Facebook has 500 million active users. If it were a country, the Kingdom of Facebook would have the third largest population on the earth. Those are impressive numbers, especially for a company started in 2004. Every day hundreds of millions of users post personal news, upload private pictures, and connect with friends they haven’t seen face to face for years. Facebook provides an amazing service. However, if Facebook were a country its users could not be called citizens, they would be subjects. Again and again, Facebook has shown that, outside of revolt, users have no direct say as to how this powerful new social space develops.
On September 15th, four idealistic programmers will launch a different form of social network, one that you control. They call their project Diaspora* and the goal is to give the ownership of your personal life back to you. It’s an idealistic mission, but one that is increasingly necessary.
Marshall Kirkpatrick, in a January 2010 article, points out the drastic turn Facebook’s privacy stance has taken in just a few years. In 2008, Facebook creator Mark Zuckerberg said that a user’s control over privacy was “the vector around which Facebook operates." Flash forward just two years and he claims that changing social norms demand that Facebook open your information up to the world.
When I got started in my dorm room at Harvard, the question a lot of people asked was ‘why would I want to put any information on the Internet at all? Why would I want to have a website?’ And then in the last 5 or 6 years, blogging has taken off in a huge way and all these different services that have people sharing all this information. People have really gotten comfortable not only sharing more information and different kinds, but more openly and with more people. That social norm is just something that has evolved over time. We view it as our role in the system to constantly be innovating and be updating what our system is to reflect what the current social norms are. A lot of companies would be trapped by the conventions and their legacies of what they've built, doing a privacy change - doing a privacy change for 350 million users is not the kind of thing that a lot of companies would do. But we viewed that as a really important thing, to always keep a beginner's mind and what would we do if we were starting the company now and we decided that these would be the social norms now and we just went for it. -Mark Zuckerberg (emphasis added)
I agree that privacy norms are changing. Actually, I’m a big fan of social transparency. It's obvious that a certain segment of society is more and more comfortable with sharing the intimate details of their lives. That’s no reason for Facebook to force openness on all its users. It would be just as possible to give users complete control over their information and allow them to choose their own personal privacy norms. Unfortunately, under the my way or the highway system on Facebook, users have to accept what’s given to them. Diaspora doesn’t work like that. The beauty of Diaspora’s approach is how much power is given to the users. So much power, in fact, that Diaspora participants shouldn't be called users. They should be called owners.
Diaspora’s key innovation is the removal of the middle man. As one of the founder’s said during an initial pitch for funding, “in real life we talk to each other, we don’t have to hand our messages to a hub, and have them hand it to our friends.” Cutting out the hub allows you to retain control over your information. At the same time, all your information is encrypted, guaranteeing that only the people you want to share with will gain access to your personal life. Be as open or as private as you like, the point is, you have the choice.
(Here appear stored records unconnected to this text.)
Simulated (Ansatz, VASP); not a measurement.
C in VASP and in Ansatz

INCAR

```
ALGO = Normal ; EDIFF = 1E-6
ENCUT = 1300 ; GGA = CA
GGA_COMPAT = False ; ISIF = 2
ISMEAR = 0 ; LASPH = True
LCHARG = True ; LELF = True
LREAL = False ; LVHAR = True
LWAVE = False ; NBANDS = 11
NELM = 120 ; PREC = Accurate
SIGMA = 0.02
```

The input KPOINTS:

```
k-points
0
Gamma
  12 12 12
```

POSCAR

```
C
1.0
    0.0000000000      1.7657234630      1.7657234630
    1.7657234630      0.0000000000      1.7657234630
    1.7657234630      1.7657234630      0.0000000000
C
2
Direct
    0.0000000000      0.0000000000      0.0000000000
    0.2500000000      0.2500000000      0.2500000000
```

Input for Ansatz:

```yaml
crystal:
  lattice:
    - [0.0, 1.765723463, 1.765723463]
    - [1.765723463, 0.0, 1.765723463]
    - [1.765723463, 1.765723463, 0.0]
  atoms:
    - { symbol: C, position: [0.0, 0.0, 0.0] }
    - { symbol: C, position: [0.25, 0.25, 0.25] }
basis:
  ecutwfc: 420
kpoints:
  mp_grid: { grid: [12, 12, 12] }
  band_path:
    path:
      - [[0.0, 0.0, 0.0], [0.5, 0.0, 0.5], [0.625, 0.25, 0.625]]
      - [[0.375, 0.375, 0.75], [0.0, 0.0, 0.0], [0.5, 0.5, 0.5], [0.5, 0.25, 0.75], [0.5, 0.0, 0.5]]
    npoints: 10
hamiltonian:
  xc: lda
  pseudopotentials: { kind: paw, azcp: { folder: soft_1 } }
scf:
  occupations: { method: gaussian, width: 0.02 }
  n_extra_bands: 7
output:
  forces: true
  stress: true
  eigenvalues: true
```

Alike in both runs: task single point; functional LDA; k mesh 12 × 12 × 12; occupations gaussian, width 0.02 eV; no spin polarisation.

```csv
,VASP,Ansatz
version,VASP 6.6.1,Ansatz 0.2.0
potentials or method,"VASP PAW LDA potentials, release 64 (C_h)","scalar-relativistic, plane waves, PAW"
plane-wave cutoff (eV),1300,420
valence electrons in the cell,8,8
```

Diaspora has some major hurdles to overcome. They avoid the middle man by allowing any participant to create their own server. I’m confident in predicting that most users won’t want to run their own servers...or even know what that means. To address this, the Diaspora team is planning on offering a Wordpress-like service for those who want to get started with a minimum of fuss. Also, their promises of an intuitive user interface would have to be dead-on. People use online services precisely to avoid the hassle of running their own system. Diaspora needs to do all the heavy lifting behind the scenes or it won’t appeal to a mass audience. Then there’s Facebook itself. As I said, it’s the third largest country in the world. Getting its subjects to defect is quite an undertaking.
Still, I predict a slow, successful rise for Diaspora. September 15th will not prove to be another unveiling of the Segway. Instead it will be Android versus iPhone. Diaspora is creating an alternative social environment, one where personal freedom and ground-up innovation is the rule. On April 24th, 2010, four young programmers asked web users to donate ten thousand dollars so they could begin working on a dream project. In a little over a month, they received more than $200,000. People understand that their digital lives are still their own lives and they want to retain control. In just a few weeks, a new environment will start growing that can allow them to do just that.